Introduced by Milind Gadre, Senior Director R&D at VMware, Inc.
Human society today is being roiled by a combination of negative / disruptive trends such as the rise of authoritarianism and populism, fueled by xenophobia and a fear of social change. At the same time, we can see a rise in positive / cohesive concerns for expanded human rights such as LGBT rights and empowerment of women. Religious fundamentalism continues to drive many societies and contributes to several of the negative / disruptive trends identified above. At times, it feels like we are regressing to social behaviors of the past.
If one looks at humanity in the aggregate, it appears that variations of the same social trends rise and fall in waves across seemingly disconnected societies and time frames. There is an ebb and flow to these trends … positive trends seem to almost inevitably give rise to negative ones and (sometimes) vice versa. Trends may start as one or many localized events of limited scope that fade without effect, but sometimes coalesce and balloon to global scope (see for example – the Syrian Civil War started with a little graffiti). Furthermore, communications today is near instantaneous at a global scale, and it amplifies or dampens the growth of a trend.
Have you ever wondered about the possible evolution of human society? Is a continuous oscillation between cohesive and disruptive trends the “normative” state for human societies? Will the current set of negative trends be amplified leading to conflict on a global scale (as happened in the early parts of the 20th century)? Will there be a new cold war between authoritarian and liberal societies? Or will the positive / cohesive trends prevail, leading to a better society for all? How will external disruptions such as climate change affect the outcomes?

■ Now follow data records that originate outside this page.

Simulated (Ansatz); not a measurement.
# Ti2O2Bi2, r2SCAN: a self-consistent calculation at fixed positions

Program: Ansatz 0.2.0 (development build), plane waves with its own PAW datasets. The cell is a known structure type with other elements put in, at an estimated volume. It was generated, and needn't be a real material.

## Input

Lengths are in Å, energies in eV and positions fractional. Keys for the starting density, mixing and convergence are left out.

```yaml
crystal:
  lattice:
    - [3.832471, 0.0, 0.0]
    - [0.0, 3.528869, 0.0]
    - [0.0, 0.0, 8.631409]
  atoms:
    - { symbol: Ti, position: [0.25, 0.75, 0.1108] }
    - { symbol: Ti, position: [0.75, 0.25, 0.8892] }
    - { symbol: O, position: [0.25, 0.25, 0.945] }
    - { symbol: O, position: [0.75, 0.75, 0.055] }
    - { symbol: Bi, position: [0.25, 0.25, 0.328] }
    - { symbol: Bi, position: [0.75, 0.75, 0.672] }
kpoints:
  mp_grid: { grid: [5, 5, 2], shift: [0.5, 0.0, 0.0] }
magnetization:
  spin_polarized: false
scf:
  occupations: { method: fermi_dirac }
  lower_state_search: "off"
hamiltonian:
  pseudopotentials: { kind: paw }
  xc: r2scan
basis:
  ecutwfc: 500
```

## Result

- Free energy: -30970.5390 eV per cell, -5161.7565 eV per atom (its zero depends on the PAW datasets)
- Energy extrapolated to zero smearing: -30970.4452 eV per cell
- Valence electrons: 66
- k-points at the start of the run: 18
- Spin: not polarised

Is it possible for us to learn from the past when similar trends prevailed? How can we analyze past social data to make predictions of how human society will evolve?
Ideas from Data Center Ops Management
Most large-scale data analytics is now stream based. Time series analytics is a common approach to data center ops monitoring applications (e.g. Log Insight or Splunk for log analytics, Wavefront or Datadog for time series-based metrics). Commercial data center Operations Management applications routinely monitor, analyze and provide actionable feedback on highly complex, seemingly random data, at scale. Ops Management solutions can auto-identify a “normative state” and “violations” for data center systems simply by evaluating operating data as a time series over some period of time.
Today, we have a large enough population size (over 8B humans), instant global communication – and the tools to analyze data efficiently at scale. By modeling human social evolution as a stream of events – a time series – we can apply AI / ML techniques to correlate events and to extract (even possibly predict) social trends.
What It Is Not
This approach is not the same as micro-targeting – which is employed by advertisers, political parties and the like (e.g. Cambridge Analytica). Hence, we do not need personal / private information. The proposal works by analyzing events in the aggregate as a time series, not on the basis of individual personal characteristics.
Challenges / Learning Opportunities
The challenges fall into 3 buckets:
Challenge 1 – Collecting Data
We need access to both historical and real-time event data.
Event: Any happening such as demonstrations, political events, court cases, etc.
We have to concern ourselves with both
- Historical event data –
a. We need access to historical data
b. We would need to crowdsource the shaping of the data as an event stream
2 Contemporary event data – this would rely on
a. Mining of data streams such as Twitter feeds
b. Mining of news sources such as Reuters and AP feeds
c. Social media apps for crowdsourced submission of real-time events
Challenge 2 – Shaping the Data
The event data will need to be shaped as a time series and tagged with a variety of information so as to support the AI / ML routines.
Some of the possible ways in which the event data would be tagged –
Basic Tags on the Event: date, time location, country, number of people involved, etc.
Social Trend Tags on the Event: Racism, xenophobia, authoritarianism, populism, civil rights, etc.
Information relation to the Event locale (incomplete list): Coefficient of social friction (0 to 1), economic conditions, Gini coefficient, weather, climate change, etc.
Challenge 3 – Developing the AI / ML Analytics
The final challenge is the actual development of the AI / ML analytics and the fine tuning so that we can
1. Based on historical event data, accurately model and predict historical trends – this is the Learning part.
2. Predict future trends based on a combination of historical and contemporary event data.
This project offers a challenging opportunity for students that are interested in learning about AI
/ ML and are also interested and curious in making sense of the complex political and social trends in our societies. There are opportunities to learn about the end to end challenges involved in developing a real-world AI / ML application – from collecting the data, then shaping it, followed by developing and fine-tuning the algorithms. There are challenges to be addressed in scraping social media and building apps for collecting contemporaneous events. There are opportunities for developing interesting data visualizations and user interfaces. Finally – there are opportunities to write and publish technical papers.